Not Since ‘Jack and the Beanstalk’ Has Anyone Made a Worse Trade Than This
Posted on | December 9, 2022 | 1 Comment
A textbook example of what bargaining from a position of weakness looks like: The U.S. released an infamous terrorist arms dealer known as “The Merchant of Death” for a lesbian dopehead basketball player.
One need not be biased against lesbians or marijuana users — “Why, some of my best friends . . .” — to see what’s wrong with this deal. Nor is it necessary, in criticizing the Biden administration’s fecklessness, to forget that Vladimir Putin is a bad guy, and that the prosecution and imprisonment of Brittney Griner was essentially about hostage-taking.
Even if you are deeply sympathetic to cannabis consumers and lesbians, and deeply hostile to Putin’s regime, still one must recognize this: In negotiating with authoritarians, a democracy is always at a disadvantage, because the antagonist is essentially immune to public opinion.

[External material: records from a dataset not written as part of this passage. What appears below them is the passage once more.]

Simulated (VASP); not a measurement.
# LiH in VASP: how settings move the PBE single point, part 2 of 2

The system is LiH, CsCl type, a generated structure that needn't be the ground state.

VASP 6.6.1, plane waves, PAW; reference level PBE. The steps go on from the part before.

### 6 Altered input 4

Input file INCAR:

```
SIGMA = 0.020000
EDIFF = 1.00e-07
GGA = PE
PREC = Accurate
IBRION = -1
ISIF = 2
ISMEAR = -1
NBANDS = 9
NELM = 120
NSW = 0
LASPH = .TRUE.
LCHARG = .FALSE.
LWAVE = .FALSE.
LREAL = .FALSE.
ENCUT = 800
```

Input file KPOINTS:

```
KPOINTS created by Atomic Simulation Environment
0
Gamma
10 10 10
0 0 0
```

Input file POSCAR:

Sure, Putin is a tyrant and, sure, nine years in prison is a conspicuously harsh sentence for cannabis possession, but there are other Americans serving prison sentences in foreign countries for crimes that might have gotten them only probation in U.S. cities with slap-on-the-wrist prosecutors like George Gascón and Larry Krasner.
Russia’s prosecution of Griner was obviously part of a propaganda strategy, at a time when Putin’s invasion of Ukraine has made him an international pariah, and the bottom line is, it worked.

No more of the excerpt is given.